A while back, I had a little pet project to try and simplify the process of sniffing out the over- and under-performers relative to strikeout rates. More specifically, recognizing the sometimes wild fluctuations between strikeout rates year to year, I wanted a better idea if a particular pitcher earned their increase (or decrease) in the category. Was there a process — similar to the one we use on ERA with batting average on balls in play and strand rates — that we could go through for strikeout rates?
Obviously, a high swinging strike rate suggests an inherent ability to strike batters out. Makes sense –- you don’t miss many bats, you’re not likely to wind up registering many strikeouts. So using the swinging strike rate to potentially identify the pretenders from the contenders has merit as the season wears on. But I wanted to tighten that up a bit — add variables that would perhaps control for another part of a pitcher’s skill set to help us identify who should reasonably be expected to strike out more, or fewer, batters. And of course, this is with fantasy baseball in mind –- so the idea was that we can all outsmart the next guy relative to the strikeout column.
I originally looked at strikeouts per nine innings pitched (K/9) as my dependent variable in the analysis, but as colleague Jeff Zimmerman astutely pointed out to me later, the strikeout percentage is a stronger measure to show actual ability. That is, “three straight strikeouts in an inning is better than three strikeouts and three hits in an inning even though they both end up as the same K/9.” An excellent observation. So back to the drawing board I went, with some improvements to the sample size, the overall data set, and yes, we’ll use strikeout percentage as our dependent variable.
First, the data set.
I’m looking at starting pitchers who tossed at least 100 innings in 2011. In the last study, I only used qualified starters and it served to limit the sample set considerably, so this opens things up accordingly. In order to make a strikeout rate comparison with the previous year, which will help us with the model, I need these pitchers to have thrown at least 100 innings in 2010 as well. So we lose some names in that cut (most notably, guys like Jeremy Hellickson, Jordan Zimmerman, Michael Pineda, Vance Worley, Brandon Beachy, Cory Luebke, and Alexi Ogando).
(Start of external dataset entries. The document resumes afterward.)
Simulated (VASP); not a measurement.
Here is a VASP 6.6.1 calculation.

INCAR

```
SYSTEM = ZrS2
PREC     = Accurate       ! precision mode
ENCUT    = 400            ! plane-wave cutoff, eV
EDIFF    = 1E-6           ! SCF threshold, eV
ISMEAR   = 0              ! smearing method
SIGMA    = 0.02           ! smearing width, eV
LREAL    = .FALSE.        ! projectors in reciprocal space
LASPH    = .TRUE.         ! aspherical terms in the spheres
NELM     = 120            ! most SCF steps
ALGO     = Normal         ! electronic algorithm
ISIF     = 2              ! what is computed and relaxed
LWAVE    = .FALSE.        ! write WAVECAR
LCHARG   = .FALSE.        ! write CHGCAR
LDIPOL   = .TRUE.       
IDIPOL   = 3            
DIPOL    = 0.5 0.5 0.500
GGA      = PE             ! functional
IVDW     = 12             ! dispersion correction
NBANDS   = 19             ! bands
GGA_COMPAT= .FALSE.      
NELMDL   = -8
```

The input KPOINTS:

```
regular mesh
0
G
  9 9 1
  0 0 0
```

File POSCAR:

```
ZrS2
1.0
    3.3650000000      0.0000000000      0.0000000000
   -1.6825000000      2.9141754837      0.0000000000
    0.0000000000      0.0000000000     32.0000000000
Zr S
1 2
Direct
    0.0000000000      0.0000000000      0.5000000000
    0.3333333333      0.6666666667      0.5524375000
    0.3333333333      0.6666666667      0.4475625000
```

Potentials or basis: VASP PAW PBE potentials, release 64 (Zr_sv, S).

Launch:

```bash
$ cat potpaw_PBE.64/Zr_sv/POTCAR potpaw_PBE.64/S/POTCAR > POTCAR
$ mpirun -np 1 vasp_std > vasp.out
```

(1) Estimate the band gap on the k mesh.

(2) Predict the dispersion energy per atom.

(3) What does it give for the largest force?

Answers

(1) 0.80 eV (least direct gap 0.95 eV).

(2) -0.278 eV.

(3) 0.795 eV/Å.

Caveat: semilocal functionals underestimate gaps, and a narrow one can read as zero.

Next, I only wanted to compare pitchers that use their fastball enough to make the velocity on that pitch relevant, and thus kicked out R.A. Dickey and Tim Wakefield. Comparing their fastball velocity in this sample would only serve to skew the results since they’re obviously working on the knuckler for their outs, by and large. So we lose two more.
What we’re left with is a sample of 97 starting pitchers who have thrown at least 100 innings in the last two seasons.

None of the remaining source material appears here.